VP Rehn: Intervention in ECON Committee on macro-economic imbalances and fiscal policy


In his opening remarks, Rehn focused on the in-depth reviews the Commission presented two weeks ago, and the Communications on the coordination of major economic reforms and their financial support.

On April 10, the Commission presented In-Depth Reviews for 13 Member States. While the challenges that are analysed and discussed in the IDRs tend to differ from country to country, some policy issues are common to several countries. These are:

  1. External adjustment, both of the current account and of the trade balance, is proceeding, but external financial liabilities remain a risk for several countries.
  2. Both structural and cost competitiveness remain crucial concerns in a number of economies.
  3. Deleveraging is moving on in the private sector, but debt levels remain high. This translates into low consumption and investment, which weighs negatively on growth.
  4. Housing markets are adjusting, but there is more to go still.

Our conclusion is that there are macro-economic imbalances in all Member States for which IDRs were prepared, but their nature and gravity differ. Each of them requires policy action and monitoring.

  • For Spain and Slovenia, we consider that the imbalances are excessive.
  • In Slovenia, which is in a still manageable economic situation, excessive macro-economic imbalances have been building up. In a context of negative economic trends, the risks for financial stability that stem from corporate indebtedness and deleveraging are substantial. These risks are compounded by limited adjustment capacity in labour and capital markets and in an economic structure dominated by state-ownership.
  • In Spain, despite significant progress in 2012, there are still excessive macro-economic imbalances. Very high domestic and external debt continues to pose risks for growth and financial stability. While there have been improvements in competitiveness and visible adjustments of flows, notably the current account deficit, challenges remain.

Very high unemployment and excessively tight financing conditions have exposed the vulnerabilities represented by those imbalances. The Commission works in partnership with the Slovenian and Spanish governments, as well as with other governments. We want to support these countries in their reform efforts. In the case of Slovenia, in order to reverse the negative trend, it should complete the reforms it has started and include comprehensive and concrete policy measures in its forthcoming National Reform Programme and Stability Programme. In the same vein, Spain should maintain the reform momentum by including comprehensive and concrete policy measures in its programmes.
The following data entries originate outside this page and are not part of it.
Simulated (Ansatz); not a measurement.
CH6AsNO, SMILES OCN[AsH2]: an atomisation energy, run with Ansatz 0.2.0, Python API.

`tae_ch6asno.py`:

Against this background, the Commission will now closely examine the forthcoming National Reform Programmes and Stability Programmes of all countries. Following that, our policy advice will be integrated in the package of country-specific recommendations in the end of May. This package will also cover the Excessive Deficit Procedure...

The pace of fiscal consolidation is now slowing down in Europe. This year, the structural fiscal effort will be ¾ of a percentage point of GDP in the euro area – half of last year’s figure of 1.5 percentage points. The decisions leading to this reduction were made in 2012, in line with the Commission’s recommendations of last spring. By comparison, the United States is reducing its deficit by 1.75 percentage points this year, proportionally twice as much as in Europe.

What has enabled this slower adjustment? This slowing down of the pace of fiscal consolidation has been made possible by three factors:

  • first, by the increased credibility of fiscal policy which the euro area Member States have achieved since 2011;
  • second, by the decisive action the ECB has taken to stabilise the markets; and
  • third, by the reform of EU economic governance, which provides an effective framework for a differentiated fiscal adjustment and the advancement of structural reforms.

Thanks to these factors, we have the room to make fiscal policy with a more medium-term view. This was not possible in 2010-2011, when several euro area countries were in danger of becoming insolvent or of falling into to the whirlpool of prohibitively high interest rates. At that time, many Member States had to restore their policy credibility by difficult decisions to bring their public finances onto a sustainable path.

Against the backdrop of the current economic outlook and the results of the IDRs, the case for a timely pursuit of necessary structural reforms and for rebuilding and deepening the EMU is evident. To this end, the Commission presented in March two communications: one on the ex- ante coordination of major economic policy reforms, and the other on a Convergence and Competitiveness Instrument.